Employee Benefits Compliance, Penalties, Reporting Requirements

ACA Reporting: New Procedures to Request Social Security Numbers

social security
WHAT Information reporting entities must make reasonable efforts to obtain Social Security numbers of all individuals enrolled in group health plans and health insurance policies. IRS Notice 2015-68 updates the procedures defining what constitutes a “reasonable effort.”
WHEN 1) Upon initial enrollment or by first open enrollment after September 17, 2015, if later; 2) a reasonable time thereafter; and   3) by December 31 of the year following the initial request.
WHO Providers of “minimum essential coverage” (MEC), which includes employers who sponsor self-insured group health plans and also health insurance carriers who offer MEC.
WHY The information is needed on the 1095-C that large employers must furnish to full-time employees and on the 1095-B that health insurance issuers and sponsors of self-insured plans must furnish to all enrollees.   Additionally, there are penalties for not obtaining Social Security numbers or at least making reasonable efforts to obtain them.
CITES Code sections 6055, 6056, IRS Notice 2015-68.


ACA Information Reporting requires:

  • “Applicable large employers” (ALEs) that sponsor insured group health plans to report the names and Social Security numbers of all full-time employees, whether or not they are offered or enroll in the employer’s group health plan.
  • Self-insured employers of any size to report the names and Security numbers of all individuals who are enrolled in the employer’s group health plan.

Employers subject to these reporting requirements generally will be subject to penalties for failing to comply, except if they are unable to obtain Social Security numbers of non-employees, after making reasonable efforts to do so, they will not be subject to penalties if they report dates of birth rather than Social Security numbers.

This article explains what the IRS considers to be a reasonable effort to obtain a Social Security number.

Why Are Social Security Numbers Required?

All entities providing “minimum essential coverage” (MEC) must file annual information returns with the IRS (Form 1094-B) and furnish a statement to the taxpayer (1095-B). This is required under Code section 6055. In section III of the 1095-B or C, the employer or insurer provides month by month information on coverage status for each individual in the group health plan, and must provide each person’s name and either Social Security number of date of birth.

“Applicable Large Employers” (ALEs) are subject to similar requirements under section 6056 and must file Forms 1094-C and 1095-C. These annual filings must include information about the coverage offered and which months each full-time employee was enrolled or not, including each full-time employee’s TIN (Social Security number) and months of coverage. For ALEs, the requirements apply for all full-time employees whether or not they are enrolled in the employer’s group health plan.

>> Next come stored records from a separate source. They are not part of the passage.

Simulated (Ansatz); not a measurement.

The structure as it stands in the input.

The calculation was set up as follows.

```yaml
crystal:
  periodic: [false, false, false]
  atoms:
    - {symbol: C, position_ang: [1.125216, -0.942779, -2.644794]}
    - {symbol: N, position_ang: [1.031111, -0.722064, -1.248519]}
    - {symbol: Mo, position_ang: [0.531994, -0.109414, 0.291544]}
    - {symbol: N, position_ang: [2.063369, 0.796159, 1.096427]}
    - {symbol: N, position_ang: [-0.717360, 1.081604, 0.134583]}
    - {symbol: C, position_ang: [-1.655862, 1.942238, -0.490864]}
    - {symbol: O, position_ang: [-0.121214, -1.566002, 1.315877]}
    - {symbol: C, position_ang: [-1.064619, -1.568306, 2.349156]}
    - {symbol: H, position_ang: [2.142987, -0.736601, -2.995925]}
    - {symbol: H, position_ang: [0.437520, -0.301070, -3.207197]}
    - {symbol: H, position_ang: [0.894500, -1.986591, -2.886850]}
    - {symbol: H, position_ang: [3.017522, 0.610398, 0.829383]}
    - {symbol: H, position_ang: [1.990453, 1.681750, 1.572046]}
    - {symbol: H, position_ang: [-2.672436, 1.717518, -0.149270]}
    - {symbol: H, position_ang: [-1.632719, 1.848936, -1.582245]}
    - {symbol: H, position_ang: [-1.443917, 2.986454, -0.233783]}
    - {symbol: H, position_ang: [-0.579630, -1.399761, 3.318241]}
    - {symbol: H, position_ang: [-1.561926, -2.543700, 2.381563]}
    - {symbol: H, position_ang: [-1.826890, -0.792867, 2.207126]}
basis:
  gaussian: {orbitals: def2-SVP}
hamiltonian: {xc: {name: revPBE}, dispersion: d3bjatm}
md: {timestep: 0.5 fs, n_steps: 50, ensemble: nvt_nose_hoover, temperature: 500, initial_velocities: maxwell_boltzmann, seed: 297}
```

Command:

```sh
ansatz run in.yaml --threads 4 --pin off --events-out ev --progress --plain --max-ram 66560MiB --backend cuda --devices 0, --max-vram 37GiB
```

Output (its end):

The reason these annual filings and statements are required is to allow taxpayers and ALEs to establish—and the IRS to verify—that individuals have or were offered minimum essential coverage. This in turn affects whether the individual is subject to the individual mandate tax and/or is eligible for a subsidy to buy health insurance in the Health Insurance Marketplace, and whether the ALE may be subject to a potential “employer mandate” penalty under Code section 4980H.

Relief from Penalties for Reasonable Cause

A plan sponsor or health insurer that fails to file a correct information return (§ 6721) or to furnish a correct payee statement (§ 6722) may be subject to penalties. The preamble to the § 6055 regulations  provides that—for 2015 coverage only—the IRS will not impose penalties on reporting entities that can show they made good faith efforts to comply with the information reporting requirements. This relief applies to incorrect or incomplete information, including Social Security numbers or dates of birth, reported on a return or statement.

The preamble to the § 6055 regulations also notes the general rule under § 6724 regulations, that the §§ 6721 and 6722 penalties may be waived if a failure is due to reasonable cause, that is, the reporting entity demonstrates that it acted in a responsible manner and the failure is due to significant mitigating factors or events beyond the reporting entity’s control. The section 6724 regulations (at § 301.6724-1(e)) specify the procedures a reporting entity must follow in requesting Social Security numbers to establish that the entity acted in a responsible manner even if it was unable to obtain the information.

What is a Reasonable Effort to Obtain a Social Security Number?

On September 17, 2015, the IRS issued Notice 2015-68, which amends the definition of reasonable effort from what is in the 6724 regulations.  Pending the issuance of additional guidance, the following “solicitations” (requests) will be considered reasonable effort and reporting entities will not be subject to penalties for failure to report a Social Security number if:

  • the initial solicitation is made at an individual’s first enrollment or, if already enrolled on September 17, 2015, the next open enrollment season,
  • the second solicitation is made at a reasonable time thereafter, and
  • the third solicitation is made by December 31 of the year following the initial solicitation.

Additionally, a reporting entity is not required to solicit a Social Security number from an individual whose coverage is terminated.  Thus, if a family member had coverage under an employer’s self-funded plan from January 1 – July 31, 2015 but the employer did not obtain the individual’s Social Security number before the end of July, the employer can report the individual’s date of birth on the 1095-B or 1095-C, and the employer will not be subject to a penalty.

Next Steps for Employers

  • If you have a self-funded plan on which you are subject to information reporting requirements and you have not yet requested Social Security numbers from all individuals enrolled in the plan, you should do so immediately or with your open enrollment after September 17, 2015. You should already have employees’ Social Security numbers, so you should just have to request those from enrolled spouses and dependents. You do not have to report Social Security numbers of family members who are not enrolled in the plan.
  • If you have already made an initial request for Social Security numbers from all individuals enrolled in the plan, you must send a second request within a “reasonable time thereafter” to those who have not yet provided the information.  Depending on when you sent the initial request, this may be before the end of 2015, in January 2016, or some later date in 2016.
  • If your initial request for Social Security numbers was in 2015, then by December 31, 2016 you must make a third request for the information to individuals who still did not provide the information after your first or second request.
  • If you want to submit comments to the IRS on this subject, written comments are due on or before November 16, 2015, and may be submitted electronically to Notice.Comments@irscounsel.treas.gov. Please include “Notice 2015-68” in the subject line of any electronic communications. Alternatively, written comments may be mailed to Internal Revenue Service, CC:PA:LPD:PR (Notice 2015-68), Room 5203, P.O. Box 7604, Ben Franklin Station, Washington, DC 20044.